Finally, we need to remember that RFID is just a tool to improve efficiencies and deliver on consumer needs. We need to define the business processes across the supply chain that can increase our efficiencies and better deliver against consumer needs using RFID as a tool. Then we need to test those new "best practices" to verify their benefits and the role RFID plays in those new processes. GDS and RFID can improve business operations if properly integrated into the supply chain. The technologies will only be successful if the information is accurate, our communications are consistent and supply chain processes are transformed to fully realize the promised benefits. This should be a year to act on the non-technology side of these technologies.

Working With Suppliers To Improve Performance

Mike Heschel, CIO, Kroger: Most of Kroger's thousands of suppliers don't have a clear picture of how they are doing or what is expected in terms of performance, and are therefore lacking a sense of accountability. We have a system in place that penalizes suppliers for missing certain targets, such as on-time delivery, but it doesn't prevent problems. It's also very time consuming to manage. Years of low visibility and poor communication with a large portion of our suppliers have brought average service levels down to an unacceptable level. Because this ultimately impacts customer satisfaction-and Kroger's bottom line-we have changed the paradigm and developed a process for working proactively with suppliers to prevent problems and improve performance on key metrics. The strategy we envisioned includes clearly communicating expectations and sharing performance data with our entire supplier base, and engaging suppliers in collaborative work processes to identify, and avoiding issues before they arise.

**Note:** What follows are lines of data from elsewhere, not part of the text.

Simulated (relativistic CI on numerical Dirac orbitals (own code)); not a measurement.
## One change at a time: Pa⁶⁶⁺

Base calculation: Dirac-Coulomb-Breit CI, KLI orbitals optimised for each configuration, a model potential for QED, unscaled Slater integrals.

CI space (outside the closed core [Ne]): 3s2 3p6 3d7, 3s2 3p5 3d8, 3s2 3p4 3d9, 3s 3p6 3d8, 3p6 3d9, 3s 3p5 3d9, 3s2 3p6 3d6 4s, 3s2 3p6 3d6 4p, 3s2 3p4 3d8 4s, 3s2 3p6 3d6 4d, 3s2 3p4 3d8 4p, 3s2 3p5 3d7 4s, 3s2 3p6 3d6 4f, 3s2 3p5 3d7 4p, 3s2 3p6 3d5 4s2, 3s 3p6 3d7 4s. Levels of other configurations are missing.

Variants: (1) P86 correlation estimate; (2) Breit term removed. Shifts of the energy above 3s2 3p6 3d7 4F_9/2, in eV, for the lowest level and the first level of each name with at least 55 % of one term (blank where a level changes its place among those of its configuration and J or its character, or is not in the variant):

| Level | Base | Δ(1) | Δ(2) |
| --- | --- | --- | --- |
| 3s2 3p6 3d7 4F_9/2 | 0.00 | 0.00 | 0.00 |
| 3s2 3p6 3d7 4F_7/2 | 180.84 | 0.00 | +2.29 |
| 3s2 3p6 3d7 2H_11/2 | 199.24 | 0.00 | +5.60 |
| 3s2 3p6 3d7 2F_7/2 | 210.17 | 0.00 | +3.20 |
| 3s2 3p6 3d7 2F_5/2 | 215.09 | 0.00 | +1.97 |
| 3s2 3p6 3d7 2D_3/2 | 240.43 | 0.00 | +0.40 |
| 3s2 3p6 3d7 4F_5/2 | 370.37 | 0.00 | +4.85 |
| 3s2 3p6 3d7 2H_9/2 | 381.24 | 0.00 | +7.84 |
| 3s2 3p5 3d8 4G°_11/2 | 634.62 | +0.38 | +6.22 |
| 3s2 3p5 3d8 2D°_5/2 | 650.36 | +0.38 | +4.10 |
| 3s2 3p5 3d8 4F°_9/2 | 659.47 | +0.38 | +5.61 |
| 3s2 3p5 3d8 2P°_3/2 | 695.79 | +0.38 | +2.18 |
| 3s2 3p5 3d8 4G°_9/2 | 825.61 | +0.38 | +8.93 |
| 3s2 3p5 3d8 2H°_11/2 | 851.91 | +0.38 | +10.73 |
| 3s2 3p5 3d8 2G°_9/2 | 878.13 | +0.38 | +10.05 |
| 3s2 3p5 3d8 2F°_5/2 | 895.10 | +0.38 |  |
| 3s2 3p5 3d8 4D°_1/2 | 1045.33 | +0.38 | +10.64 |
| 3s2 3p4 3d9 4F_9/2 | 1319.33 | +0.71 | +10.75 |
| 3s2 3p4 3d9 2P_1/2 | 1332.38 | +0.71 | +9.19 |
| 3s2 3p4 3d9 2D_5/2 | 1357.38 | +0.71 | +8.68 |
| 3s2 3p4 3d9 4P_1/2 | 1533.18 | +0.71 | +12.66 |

Throughout 2005, we're focusing on rolling out an automated and broad-based scorecard reporting and collaboration program to support this process, using GNX's Supplier Performance Manage-ment solution. A key element of success is demonstrating to both internal users and suppliers that the technology and processes will actually improve effectiveness and save time, instead of adding another layer of overhead. And ultimately, it does alter the way Kroger works with suppliers, so we'll be addressing change management issues as well. Additional challenges of this implementation include: Some data is elusive and difficult to get. Other data has only limited usefulness due to faulty measuring points or process limitations. For example, "on time" shipments from the vendor could be considered late due to our delays in the receiving process.